Put this at the top of every file, unless you really really want to work with factors. This will save you a lot of confusion
options(stringsAsFactors = FALSE)
The main wiki page around these examples is at: http://wiki.tudelft.nl/bin/view/Education/SPM955xABMofCAS/LectureDataAnalysis
The code + data we will be using is at https://github.com/cbdavis/Demo-Analyzing-Netlogo-Data-with-R
The contents are:
Put all these into the same directory, open up RStudio and set your working directory to this directory containing the files. Click on “Session -> Set Working Directory -> Choose Directory” to do this.

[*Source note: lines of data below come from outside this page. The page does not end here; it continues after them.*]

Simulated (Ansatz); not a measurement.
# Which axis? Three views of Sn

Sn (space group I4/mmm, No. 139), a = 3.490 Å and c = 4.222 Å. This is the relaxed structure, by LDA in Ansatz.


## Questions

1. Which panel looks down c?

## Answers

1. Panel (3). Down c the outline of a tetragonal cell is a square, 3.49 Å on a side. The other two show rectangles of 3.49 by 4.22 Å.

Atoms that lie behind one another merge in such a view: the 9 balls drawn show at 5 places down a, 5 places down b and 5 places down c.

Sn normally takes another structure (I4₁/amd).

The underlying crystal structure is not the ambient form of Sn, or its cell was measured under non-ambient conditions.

Then install the necessary packages for R
See http://www.statmethods.net/index.html for a good overview of R
RStudio has four panels, and in the default config these are:
Top Left - Code - here you can open and work on different script files
Top Right - Workspace/History
Bottom Left - Console
Bottom Right - Files/Plots/Packages/Help
You can run lines of code by highlighting them, and then clicking on “Run” above.
You can run all the code at once by doing Code -> Run Region -> Run All
Add two numbers, this will only show the value in the console output
1 + 1
## [1] 2
Assign a variable, this way the answer is stored
a = 1 + 1
Same as above, just using “<-” instead of “=”
a <- 1 + 1
now add up two different variables
b = 3
c = a + b
make a vector, c() is the function for putting elements into a vector
d = c(3,2,1,4)
find the length
length(d)
## [1] 4
calculate the average and standard deviation
mean(d)
## [1] 2.5
sd(d)
## [1] 1.291
do a simple plot
plot(d)
make another vector e, which is filled with random numbers ranging from 0 to 1, and contains the same number of elements as the d vector
e = runif(length(d), 0, 1)
combine these two vectors into a matrix, where d is the left column and e is the right column
f = cbind(d, e)
combine these two vectors into a matrix, where d is the top row and e is the bottom row
g = rbind(d, e)
See http://www.statmethods.net/advstats/matrix.html for more information about working with matrices
transpose the matrix that you just made above
t(g)
## d e
## [1,] 3 0.01398
## [2,] 2 0.47766
## [3,] 1 0.76745
## [4,] 4 0.71165
element-wise multiplication of two vectors
h = d * e
matrix multiplication
d %*% t(e)
## [,1] [,2] [,3] [,4]
## [1,] 0.04195 1.4330 2.3024 2.1349
## [2,] 0.02797 0.9553 1.5349 1.4233
## [3,] 0.01398 0.4777 0.7675 0.7116
## [4,] 0.05594 1.9106 3.0698 2.8466
Also, when you save R, it will request if you want to save the workspace This means that it will save all the variables currently loaded in the workspace
use rm(variableName) to remove variables from the workspace
TODO: Make sure that you have these packages installed where you see “library(something)”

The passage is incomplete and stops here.